Monday, February 19, 2024

A Walk on the Wild Side

A Walk on the Wild Side


Friday 17th and Saturday 18th February, 2024


Our guide describes it as an “extraordinary walk along the Canal de Beauregard.  Built by slaves in 1760, this canal brought water around a steep mountain to supply the distilleries of St. Pierre.  The canal is fairly level, often shady, and easy, but you must have a head for heights for you walk along the outer canal wall, about 18 inches wide.  The panoramic views are often dizzyingly precipitous.”  Naturally it seemed like a “must do” to us.  There was the small problem of almost no information about how to get to the start.  This is where the web is a great help.


Looking at the location of the “recommended” start of the walk, we thought we should hire a car.  We were remarkably unsuccessful. One place was not open the first three times we visited. Finally, they were open, but had no cars for Saturday.  We probably could have got a car from the only other car rental in town but we balked at the price, 70 euros/day!  Our only option seemed to be the bus.  Here we felt somewhat handicapped by our rudimentary French.  Quizzing the bus driver wasn’t exactly reassuring.  Initially, she denied that she went to the Canal.  After showing the name of nearest town, she agreed that the route went there.  It is always good to start an exciting adventure with a little extra uncertainty.  

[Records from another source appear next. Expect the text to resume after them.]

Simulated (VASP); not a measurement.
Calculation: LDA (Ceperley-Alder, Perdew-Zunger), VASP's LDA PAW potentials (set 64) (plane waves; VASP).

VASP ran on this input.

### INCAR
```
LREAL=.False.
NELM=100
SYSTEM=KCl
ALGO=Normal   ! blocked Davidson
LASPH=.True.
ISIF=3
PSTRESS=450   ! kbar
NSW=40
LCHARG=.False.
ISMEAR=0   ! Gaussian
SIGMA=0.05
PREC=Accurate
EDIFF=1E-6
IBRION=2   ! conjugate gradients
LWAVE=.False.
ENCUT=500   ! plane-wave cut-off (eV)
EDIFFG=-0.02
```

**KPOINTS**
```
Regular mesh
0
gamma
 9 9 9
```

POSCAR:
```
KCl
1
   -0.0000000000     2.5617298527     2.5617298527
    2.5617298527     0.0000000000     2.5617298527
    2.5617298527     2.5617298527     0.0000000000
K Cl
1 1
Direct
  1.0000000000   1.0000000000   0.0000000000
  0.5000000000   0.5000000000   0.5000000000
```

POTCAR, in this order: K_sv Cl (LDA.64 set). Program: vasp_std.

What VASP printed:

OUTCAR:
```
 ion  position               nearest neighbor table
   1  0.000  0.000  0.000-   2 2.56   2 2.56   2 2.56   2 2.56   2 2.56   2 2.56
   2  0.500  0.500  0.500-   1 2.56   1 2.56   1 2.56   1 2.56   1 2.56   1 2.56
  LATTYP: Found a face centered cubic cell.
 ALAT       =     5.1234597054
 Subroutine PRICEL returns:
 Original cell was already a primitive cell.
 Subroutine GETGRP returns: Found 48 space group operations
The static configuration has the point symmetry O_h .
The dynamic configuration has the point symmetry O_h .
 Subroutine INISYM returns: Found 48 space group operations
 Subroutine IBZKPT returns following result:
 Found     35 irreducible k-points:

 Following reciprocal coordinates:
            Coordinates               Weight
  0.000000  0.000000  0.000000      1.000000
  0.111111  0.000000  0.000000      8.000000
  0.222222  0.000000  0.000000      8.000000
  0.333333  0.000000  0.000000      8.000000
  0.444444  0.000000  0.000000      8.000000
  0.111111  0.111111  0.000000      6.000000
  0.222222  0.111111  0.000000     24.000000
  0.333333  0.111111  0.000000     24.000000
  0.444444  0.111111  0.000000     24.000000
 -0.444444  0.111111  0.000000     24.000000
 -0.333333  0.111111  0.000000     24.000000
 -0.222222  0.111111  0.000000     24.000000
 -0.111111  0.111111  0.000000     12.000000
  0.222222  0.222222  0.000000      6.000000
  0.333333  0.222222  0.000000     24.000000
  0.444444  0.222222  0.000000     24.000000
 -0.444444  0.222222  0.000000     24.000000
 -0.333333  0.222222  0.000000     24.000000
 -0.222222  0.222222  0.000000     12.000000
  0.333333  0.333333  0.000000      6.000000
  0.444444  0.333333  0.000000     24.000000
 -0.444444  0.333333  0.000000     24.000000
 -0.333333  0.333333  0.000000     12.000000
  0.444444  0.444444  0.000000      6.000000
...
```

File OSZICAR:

The bus dropped us off in the town in question, quite a way up into the hills.  Google maps suggested that a half-mile walk would take us to the bottom end of the canal (when has Google maps ever been wrong?) To our dismay, that half-mile walk was steeply downhill (a joy for the return trip!).  However, we did arrive at a fenced-off area with signs saying no pedestrians allowed, suggesting risk of serious injury.  We actually knew the walk was officially closed, but we weren’t the first people to go through the broken section of the fence! 


The canal was smaller than I expected, perhaps three feet wide with a couple feet of water flowing through.  It might be described as an aqueduct elsewhere. The canal wall was narrow and broken up in places.  Some sections were certainly what Mike would call “airy”.  I didn’t feel that my balance was all that great, but we persisted with Mike carrying my pack on the outward leg.  For some sections, water was pouring over the canal wall.  In other areas, something like sandbags had been laid along the top of the wall.  As they were actually filled with dirt and saturated with water, they provided an unnervingly squidgy surface for walking.  Did I forget to mention that we met about four parties of people coming in the opposite direction?  Mostly we stopped on sections of real ground to let people pass.  One party we met along an extensive exposed section.  These young women were nice enough to back up quite a long way to let us through.  


Once we arrived at the far end of the canal, we breathed a sigh of relief.  Unfortunately, it’s an “out and back” walk so we had to face it all again!  Fortified by lunch, we set off on the return journey.  This time I managed to carry my backpack, as well as move along at a better pace.  I might even have looked at the view once or twice! Soon we were back where we started.  That half-mile was just as steep going up-hill.  Once we arrived at the bus stop, we checked the wait time for another bus.  As far as we could tell it wasn’t due for another 40 minutes, so we decided to walk down to the main road and back to St. Pierre.  According to my phone (can you trust that thing?), we had walked over 9 miles, in temperatures of 85oF (30oC). We were a tad tired and a little overheated. Thank goodness for the swim after returning to the boat.


This morning, we went to shore for a speedy provisioning trip and then departed to Fort de France.  A couple hours of motor-sailing got us to the anchorage.  Once again, we had some difficulty getting the anchor to set.  It’s been pretty crowded most places we have been to and I suspect that the more open areas, which we gravitate towards because there is more swinging room, tend to reflect where the bottom is rocky rather than sand. Eventually another boat pulled up anchor and left and we were able to get settled. We seem to be in a good position with regard to the many boats anchored here.  So far we are in the same spot according to our anchor alarm. 


I’m thinking that we are still a bit tired out from yesterday’s adventures, as we have spent the afternoon hanging out onboard.


Gloria


14 35.921 N, 61 04.117 W



The amazing Canal de Beauregard walk. The views were astonishing.


You walk along the 18 inch wide wall. Thankfully, many sections had some shade. 


In some sections the water was overflowing the retaining wall ... you just had to walk through it. This photo in B&W.


Gloria on the return journey ... (minus her glasses for the photo, to avoid flare from the fill-in flash)


Another set of building shots taken over the past week ... "Les portes do Sainte-Pierre"


Ditto


This is the ship that was washed ashore just south of Sainte-Pierre. A reminder of what can happen if you end up on a lee shore and your anchor system fails


A tiny lizard (anole), photographed on the hills behind Saint-Pierre. I'm trying to put together a set of lizard shots and am working on get different angles, rather than just side head shots.